In the second movement, the chorus chants "112," over and over, with childlike glee (Marsalis says his son sang the chant for two hours straight on a train ride). The sixth movement, "Cried, Shouted, Then Sung," is a New Orleans jazz funeral, complete with screams of lament from the brasses and a foot-stamping, hand-clapping chorus. The tenth movement is a woo-woo, chug-chug, clang-clang evocation of trains, "the ultimate dance machine."
On the podium, the 76-year-old Masur shimmed and danced to the beat like a true-believing jazzman, though he came up in the German symphonic tradition. At times, he had only to stand and listen as Marsalis' jazz band took off on improvisatory flights.
The BSO had performed the 1999 composition under Masur last December in Symphony Hall. On a tight rehearsal schedule here, the BSO performance was understandably less polished than that of the nattily dressed jazz band, which put on a spectacular show: This is a great bunch of musicians. Marsalis took only a limited solo role -- also spectacular, of course -- for himself, leaving most trumpet solos to his colleagues.

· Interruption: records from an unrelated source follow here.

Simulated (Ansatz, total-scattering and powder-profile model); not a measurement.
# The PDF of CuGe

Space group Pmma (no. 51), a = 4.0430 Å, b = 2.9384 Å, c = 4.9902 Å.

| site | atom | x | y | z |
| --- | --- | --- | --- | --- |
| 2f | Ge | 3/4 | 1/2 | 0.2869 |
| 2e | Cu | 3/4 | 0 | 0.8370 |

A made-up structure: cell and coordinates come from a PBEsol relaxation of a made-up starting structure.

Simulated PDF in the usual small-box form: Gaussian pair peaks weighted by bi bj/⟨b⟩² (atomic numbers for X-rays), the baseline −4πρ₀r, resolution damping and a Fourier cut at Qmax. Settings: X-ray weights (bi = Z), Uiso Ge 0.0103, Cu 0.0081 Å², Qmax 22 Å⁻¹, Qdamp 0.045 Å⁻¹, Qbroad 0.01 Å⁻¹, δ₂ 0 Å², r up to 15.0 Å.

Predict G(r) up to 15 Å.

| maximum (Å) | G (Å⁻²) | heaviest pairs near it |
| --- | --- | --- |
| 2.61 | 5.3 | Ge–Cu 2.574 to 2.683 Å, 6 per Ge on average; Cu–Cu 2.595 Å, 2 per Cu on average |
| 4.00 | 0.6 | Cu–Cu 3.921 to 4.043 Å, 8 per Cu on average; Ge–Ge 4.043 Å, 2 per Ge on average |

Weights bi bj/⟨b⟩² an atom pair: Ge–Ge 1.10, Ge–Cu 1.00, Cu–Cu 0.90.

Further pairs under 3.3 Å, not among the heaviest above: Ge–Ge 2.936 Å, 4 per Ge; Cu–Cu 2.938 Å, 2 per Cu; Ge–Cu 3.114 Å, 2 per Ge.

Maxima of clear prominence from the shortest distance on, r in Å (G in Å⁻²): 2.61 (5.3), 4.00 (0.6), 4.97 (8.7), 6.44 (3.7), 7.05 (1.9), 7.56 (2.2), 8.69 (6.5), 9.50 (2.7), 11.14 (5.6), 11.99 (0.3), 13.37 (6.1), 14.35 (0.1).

Though the vocal solos are not big, soprano Laquita Mitchell, mezzo-soprano Cynthia Renee Hardy, tenor Brian Robinson and bass-baritone Robert Honeysucker sent them out into the night like a glory train. Singing from memory as usual, John Oliver's chorus added a lusty assent.
History has not been kind to symphonic jazz. In the symphonic canon, only "Rhapsody in Blue" endures, and it is primarily a Pops piece. With "All Rise," let's see what happens.